Concatenation Physical Operation: Does it guarantee order of execution?
No, there is no documentation from Microsoft guaranteeing the behavior, therefore it is not guaranteed.
Additionally, assuming that the Simple Talk article is correct, and that the Concatenation physical operator always processes inputs in the order shown in the plan (very likely to be true), then without a guarantee that SQL Server will always generate plans that keep the same the order between the query text and the query plan, you're only slightly better off.
We can investigate this further though. If the query optimizer was able to reorder the Concatenation operator input, there should exist rows in the undocumented DMV, sys.dm_exec_query_transformation_stats
corresponding to that optimization.
SELECT * FROM sys.dm_exec_query_transformation_stats
WHERE name LIKE '%CON%' OR name LIKE '%UNIA%'
On SQL Server 2012 Enterprise Edition, this produces 24 rows. Ignoring the false matches for transformations related to constants, there is one transformation related to the Concatenation Physical Operator UNIAtoCON
(Union All to Concatenation). So, at the physical operator level, it appears that once a concatenation operator is selected, it will be processed in the order of the logical Union All operator it was derived from.

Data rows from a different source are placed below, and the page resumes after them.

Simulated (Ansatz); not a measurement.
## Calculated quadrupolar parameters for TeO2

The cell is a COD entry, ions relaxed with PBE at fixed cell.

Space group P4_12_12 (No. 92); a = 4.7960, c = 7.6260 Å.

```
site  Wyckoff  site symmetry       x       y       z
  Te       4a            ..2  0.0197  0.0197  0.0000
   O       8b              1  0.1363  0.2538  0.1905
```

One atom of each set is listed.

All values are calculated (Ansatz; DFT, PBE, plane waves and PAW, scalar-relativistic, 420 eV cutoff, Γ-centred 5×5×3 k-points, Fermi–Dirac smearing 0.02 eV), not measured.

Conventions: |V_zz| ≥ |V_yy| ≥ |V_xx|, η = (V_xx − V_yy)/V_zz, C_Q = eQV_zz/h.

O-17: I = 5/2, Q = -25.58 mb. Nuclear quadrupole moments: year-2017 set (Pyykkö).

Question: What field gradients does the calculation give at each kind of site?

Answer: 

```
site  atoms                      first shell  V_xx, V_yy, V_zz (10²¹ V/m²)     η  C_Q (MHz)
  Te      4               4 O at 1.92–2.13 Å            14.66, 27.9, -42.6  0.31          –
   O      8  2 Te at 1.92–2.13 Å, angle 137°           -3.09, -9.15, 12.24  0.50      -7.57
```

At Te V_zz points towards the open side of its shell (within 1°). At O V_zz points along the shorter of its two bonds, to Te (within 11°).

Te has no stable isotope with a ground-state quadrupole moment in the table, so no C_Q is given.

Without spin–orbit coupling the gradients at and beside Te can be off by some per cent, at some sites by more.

In fact that is not quite true. Post-optimization rewrites exist that can reorder the inputs to a physical Concatenation operator after cost-based optimization has completed. One example occurs when the Concatenation is subject to a row goal (so it may be important to read from the cheaper input first). See UNION ALL
Optimization by Paul White for more details.
That late physical rewrite was functional up to and including SQL Server 2008 R2, but a regression meant it no longer applied to SQL Server 2012 and later. A fix has been issued that reinstates this rewrite for SQL Server 2014 and later (not 2012) with query optimizer hotfixes enabled (e.g. trace flag 4199).
But about the Logical Union All operator (UNIA
)? There is a UNIAReorderInputs
transformation, which can reorder the inputs. There are also two physical operators that can be used to implement a logical Union All, UNIAtoCON
and UNIAtoMERGE
(Union All to Merge Union).
Therefore it appears that the query optimizer can reorder the inputs for a UNION ALL
; however, it doesn't appear to be a common transformation (zero uses of UNIAReorderInputs
on the SQL Servers I have readily accessible. We don't know the circumstances that would make the optimizer use UNIAReorderInputs
; though it is certainly used when a plan guide or use plan hint is used to force a plan generated using the row goal physical reordered inputs mentioned above.
Is there a way to have the engine process more than one input at a time?
The Concatenation physical operator can exist within a parallel section of a plan. With some difficulty, I was able to produce a plan with parallel concatenations using the following query:
SELECT userid, regdate FROM ( --Users table is around 3mil rows
SELECT userid, RegDate FROM users WHERE userid > 1000000
UNION
SELECT userid, RegDate FROM users WHERE userid < 1000000
UNION all
SELECT userid, RegDate FROM users WHERE userid < 2000000
) d ORDER BY RegDate OPTION (RECOMPILE)
So, in the strictest sense, the physical Concatenation operator does seem to always process inputs in a consistent fashion (top one first, bottom second); however, the optimizer could switch the order of the inputs before choosing the physical operator, or use a Merge union instead of a Concatenation.
According to Craig Freedman the order of execution for the concatenation operator is guaranteed.
From his blog post Viewing Query Plans on MSDN Blogs:
Note that when an operator has more than one child, the order of the children matters. The topmost child is the first child while the bottommost child is the second. The concatenation operator processes the children in this order.
And from books online Showplan Logical and Physical Operators Reference
The Concatenation physical operator has two or more inputs and one output. Concatenation copies rows from the first input stream to the output stream, then repeats this operation for each additional input stream.
Community wiki answer:
I don't know if you can prove that any observed behavior is always guaranteed, one way or the other, unless you can manufacture a counter-example. In the absence of that, the way to fix the order that results are returned, of course, is to add an ORDER BY
.
I don't know if there is a "fix", or that there exists a need for a fix, if you can demonstrate that in some scenarios the queries are processed in a different order.
The lack of any explicit, official documentation suggests to me that you should not depend on this. This is exactly the kind of thing that got people into trouble with ORDER BY
in a view, and GROUP BY
without ORDER BY
, 8 years ago when SQL Server 2005's optimizer was released.
With all of the new features in the newer versions of SQL Server (with more coming), even if you think you can guarantee a specific behavior today, I wouldn't expect it to hold true (until it is documented to do so).
Even if you're not depending on this behavior, what are you going to do with the results? Anyway, I wouldn't call a Simple Talk article by an outsider official. For all we know this is just a guess based on observation.
Microsoft is never going to publish official documentation saying 'x' is not guaranteed to do 'y'. This is one of the reasons we still, almost a decade later, have trouble convincing people that they can't rely on observed ordering without ORDER BY
- there is no documentation that states "it is not guaranteed."